The experiments were performed on a desktop computer equipped with Intel Corporation Xeon E3-1200 v6/7th GenCore Processor with 32 GB RAM and 240 GB SSD, NVIDIA GeForce GTX 1080 TI GPU, running Ubuntu 18.04.

3.3 Experimental Results

The tests were run for various date/time targets, and we noticed empirically an overall improvement in metrics of predictions as we added more features.

To find the best combination of features, we performed a greedy approach. First, we selected the feature with the highest impact by running the algorithm 7 times. Since using the MATIC prices gave worse results than using 0 dynamic features, we dropped this data from subsequent tests. Once we found the feature with best results, we ran the training and inference with the remaining 5 feature data and selected again the one giving best results. We continued the process for the rest of the features, thus performing a total of \(7+5+4+3+2+1=22\) trials.

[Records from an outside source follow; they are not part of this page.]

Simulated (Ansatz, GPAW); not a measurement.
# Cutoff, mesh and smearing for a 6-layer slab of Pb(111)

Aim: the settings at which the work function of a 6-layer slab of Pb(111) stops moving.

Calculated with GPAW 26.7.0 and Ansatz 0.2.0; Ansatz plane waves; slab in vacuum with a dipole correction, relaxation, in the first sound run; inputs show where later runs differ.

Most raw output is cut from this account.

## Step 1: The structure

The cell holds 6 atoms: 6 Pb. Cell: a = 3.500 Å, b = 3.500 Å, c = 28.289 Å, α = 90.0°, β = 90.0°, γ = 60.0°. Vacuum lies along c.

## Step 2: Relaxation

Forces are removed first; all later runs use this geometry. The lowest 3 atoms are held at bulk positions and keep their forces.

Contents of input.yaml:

Given \(y_{i}\) as the observed value, \(\hat{y_{i}}\) the predicted value and n the number of samples, we computed the following metrics using sklearn package:

  1. 1.

    Mean Absolute Error (MAE): \(MAE = \frac{\sum _{i=1}^{n}\left| y_{i} - \hat{y_{i}} \right| }{n}\)

  2. 2.

    Quantile Loss (QL) for a given quantile \(q\), defined as: \(L(\hat{y_{i}}, y_{i}) = \max \{q(\hat{y_{i}} - y_{i}), (q - 1)(\hat{y_{i}} - y_{i})\}\). This value is averaged across all predictions. We compared the values obtained for the following quantiles: \(q \in \{0.1, 0.5, 0.9\}\).

  3. 3.

    Mean Squared Error (MSE) and Root Mean Squared Error (RMSE) defined as: \(MSE = \frac{\sum _{i=1}^{n}(y_{i} - \hat{y_{i}})^{2}}{n}\) and \(RMSE = \sqrt{\frac{\sum _{i=1}^{n}(y_{i} - \hat{y_{i}})^{2}}{n}} = \sqrt{MSE}\). To calculate the RMSE metric, we used data normalization by re-scaling the test and predicted data to have a mean of 0 and variance of 1.

Our best performance result with 5 dynamic features is presented in Fig. 1. Table 3 shows the values obtained for each metrics, depending on number of features.

Fig. 1.
figure 1

Prediction with 5 dynamic feature inputs: \(\varXi \) prices, Transaction Values, Committed Transactions, Token Transfers, and Gas Used

3.4 Discussion

Time series forecasting is one of the most important tools used by businesses, and there are a number of frameworks data scientists can use for this purpose. As expected, there is no “silver bullet” for any problem. The empirical research conducted by Z̆unić et al. [17] concludes that DeepAR (AWS) models “show superiority over classical methods only when they have a large number of signals over which to create a model, and in the case of articles with a short history”. Since cryptocurrency prices in general and \(\varXi \) in particular have numerous covariates that can be used, one can perform accurate predictions with shorter history, a benefit that low-power (e.g. IOT) edge devices can take advantage of when deciding on the timing for submitting transactions to the blockchain.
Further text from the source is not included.